As the opinion polls proved accurate and Emmanuel Macron proceeded to the second round of the French presidential election the mood of the Pound Euro exchange rate soured.
Investors were encouraged by the unsurprising nature of the results, leading to increased bets that Macron will comfortably beat National Front leader Marine Le Pen in the final run-off.
Confidence in the Pound, meanwhile, remained limited thanks to a fresh dip in the Rightmove house price index.
Further downside pressure came from the latest raft of Confederation of British Industry (CBI) business surveys, with sentiment found to have deteriorated on the month.
Particularly discouraging was a sharp slump in the second quarter business optimism index, which weakened from 15 to just 1.
Although this was not a return to the negative readings that dominated 2016 this softening in confidence still dented demand for the Pound.
With the snap general election set to dominate the domestic outlook for the next few weeks business sentiment is unlikely to improve in the near term, particularly as so many questions remain over the issue of Brexit.
As Theresa May has maintained a hard line of rhetoric on the matter it seems unlikely that a larger Conservative majority could result in a softer exit as markets have been betting.
This left the GBP EUR exchange rate generally lacking in support in the face of the Euro’s sharp relief rally, even as some of the initial bullishness of investors faded.
Demand for the single currency is likely to remain elevated in the near term, even though the result of the final vote is still far from being a complete certainty.
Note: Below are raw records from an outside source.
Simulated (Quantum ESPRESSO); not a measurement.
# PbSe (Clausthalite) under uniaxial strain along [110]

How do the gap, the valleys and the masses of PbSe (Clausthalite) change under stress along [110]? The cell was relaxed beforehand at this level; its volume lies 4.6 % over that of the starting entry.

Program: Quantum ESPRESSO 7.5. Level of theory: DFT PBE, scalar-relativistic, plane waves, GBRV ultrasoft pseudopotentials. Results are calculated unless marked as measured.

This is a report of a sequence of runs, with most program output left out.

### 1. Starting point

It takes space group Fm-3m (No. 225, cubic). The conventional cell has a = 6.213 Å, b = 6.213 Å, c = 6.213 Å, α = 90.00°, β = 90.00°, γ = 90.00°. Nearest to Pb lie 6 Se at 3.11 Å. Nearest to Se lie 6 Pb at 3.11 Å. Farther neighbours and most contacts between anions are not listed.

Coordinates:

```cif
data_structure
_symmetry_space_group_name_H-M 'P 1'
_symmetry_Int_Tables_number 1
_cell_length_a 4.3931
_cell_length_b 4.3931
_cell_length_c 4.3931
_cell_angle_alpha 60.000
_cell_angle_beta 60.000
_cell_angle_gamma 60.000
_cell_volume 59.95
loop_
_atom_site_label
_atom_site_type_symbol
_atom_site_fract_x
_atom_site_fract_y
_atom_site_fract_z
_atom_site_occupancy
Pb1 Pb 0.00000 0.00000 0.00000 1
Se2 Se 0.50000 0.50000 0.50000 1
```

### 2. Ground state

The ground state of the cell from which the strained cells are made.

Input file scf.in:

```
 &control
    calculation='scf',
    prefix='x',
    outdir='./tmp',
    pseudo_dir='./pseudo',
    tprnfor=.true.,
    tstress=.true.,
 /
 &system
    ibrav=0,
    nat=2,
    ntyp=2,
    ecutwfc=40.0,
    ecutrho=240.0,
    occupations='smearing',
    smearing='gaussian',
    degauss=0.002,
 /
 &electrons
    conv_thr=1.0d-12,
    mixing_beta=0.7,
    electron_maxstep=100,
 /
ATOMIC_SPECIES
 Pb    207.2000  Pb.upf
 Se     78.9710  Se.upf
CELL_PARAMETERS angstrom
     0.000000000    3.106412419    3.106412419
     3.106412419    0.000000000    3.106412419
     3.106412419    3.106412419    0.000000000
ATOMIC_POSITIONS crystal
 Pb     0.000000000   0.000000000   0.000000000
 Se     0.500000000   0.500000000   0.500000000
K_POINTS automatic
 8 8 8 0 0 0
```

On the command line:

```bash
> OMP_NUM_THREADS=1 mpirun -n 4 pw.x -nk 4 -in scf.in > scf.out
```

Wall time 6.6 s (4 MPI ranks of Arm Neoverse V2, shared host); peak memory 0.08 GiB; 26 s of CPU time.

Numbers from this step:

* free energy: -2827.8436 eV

As Tim Riddell, research analyst at Westpac, noted:
‘Political uncertainty in EU may continue to unsettle markets into the German elections in September and there is still a relatively large possibility of Italian elections being called later this year (Italian elections have to take place in spring of 2018 if not before).’
Confidence in the Euro could also diminish in response to the European Central Bank’s (ECB) latest policy meeting, with policymakers likely to maintain a relatively dovish outlook on monetary policy.
If the ECB continues to talk down the possibility of its quantitative easing program being tapered in the near future then the GBP EUR exchange rate could find a rallying point.
Even so, a strong showing from April’s German and Eurozone consumer price index reports could keep the Euro on a stronger footing against its rivals.
On the other hand, any signs of increased hawkishness amongst ECB policymakers may encourage investors to continue piling into the single currency.